Crickets in the City of Spare Parts
October 2–November 6, 2021
Dan Herschlein’s solo exhibition Crickets in the City of Spare Parts explores concepts of Security as it pertains to gender, the home, and the self. The artist says of this idea, “I think it might be helpful to understand this need for security as an addiction in order to recognize the irrational behaviors it induces such as categorization, exclusion, violence, and most ironically fears and phobias (mainly of categories that have been defined as other.)” The title of the exhibition is meant to evoke an atmosphere of collapsing machines and fragmented bodies—those cast aside aspects of our selves and cultures. The mood of the exhibition, while at times somber, is ultimately one of playfulness that encourages re-invention: a repurposing of existing tools and mechanisms. Here, Herschlein depicts a world of new bodily possibilities and harmonies, searching for alternative ways of soothing rather than securing.
Herschlein’s work has traditionally dealt with the fragmentation of the body. These disembodied parts tend to reveal themselves suddenly and seemingly through a will of their own. In order to emphasize the unnerving qualities of these occurrences, Herschlein draws on the tropes and framing devices commonly used in horror films—such as unusually high or low high or low to the ground point of view—to emphasize banal elements of the composition such as baseboards, molding, or the texture of the wall. In a further shift of expectation, faces lose all significance in Herschlein’s work as they are continually reduced to shadows, silhouettes, or sacks tied up with strings. A strong focus is instead placed on the behaviors and gestures of hands, feet, limbs, and torsos. For the artist, these body parts often supersede the face in terms of importance when defining the self.

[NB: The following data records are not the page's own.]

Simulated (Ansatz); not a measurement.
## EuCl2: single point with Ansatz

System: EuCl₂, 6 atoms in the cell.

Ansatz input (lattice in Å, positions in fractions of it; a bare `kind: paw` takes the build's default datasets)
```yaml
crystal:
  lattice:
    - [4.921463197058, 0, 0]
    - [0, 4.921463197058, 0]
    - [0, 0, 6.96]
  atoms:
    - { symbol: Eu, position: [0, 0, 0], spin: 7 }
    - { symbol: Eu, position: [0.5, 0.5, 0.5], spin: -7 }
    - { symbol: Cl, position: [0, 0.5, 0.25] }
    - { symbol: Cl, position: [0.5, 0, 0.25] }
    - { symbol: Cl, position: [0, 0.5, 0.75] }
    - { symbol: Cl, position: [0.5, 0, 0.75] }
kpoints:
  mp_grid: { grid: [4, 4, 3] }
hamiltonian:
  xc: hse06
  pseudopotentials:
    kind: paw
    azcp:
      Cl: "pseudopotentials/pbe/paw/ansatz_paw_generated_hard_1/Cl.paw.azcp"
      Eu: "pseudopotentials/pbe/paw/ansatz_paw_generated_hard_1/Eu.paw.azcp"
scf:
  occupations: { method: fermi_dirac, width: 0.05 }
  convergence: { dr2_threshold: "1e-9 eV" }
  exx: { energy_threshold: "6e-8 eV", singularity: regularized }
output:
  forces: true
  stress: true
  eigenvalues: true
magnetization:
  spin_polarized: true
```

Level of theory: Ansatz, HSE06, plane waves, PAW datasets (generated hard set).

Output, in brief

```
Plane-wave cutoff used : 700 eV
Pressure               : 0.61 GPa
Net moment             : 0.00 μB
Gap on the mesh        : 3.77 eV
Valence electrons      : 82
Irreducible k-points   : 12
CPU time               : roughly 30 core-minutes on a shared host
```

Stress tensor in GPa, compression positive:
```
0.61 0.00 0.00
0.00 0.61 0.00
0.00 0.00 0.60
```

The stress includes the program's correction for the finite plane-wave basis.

In You Won’t Find It Alone, the lower half of a barefoot person can be seen edging through a cracked open door like a parent lovingly checking in on a sleeping child. However, in this scene we also see the shadows of stuffed body parts and ambiguous forms hanging from the ceiling on strings as well as works in progress scattered across the floor. For Herschlein, strings and pulleys are metaphors for fears imposed upon the body in the need to maintain security around one’s sense of normalized gender, home structures, and sense of self.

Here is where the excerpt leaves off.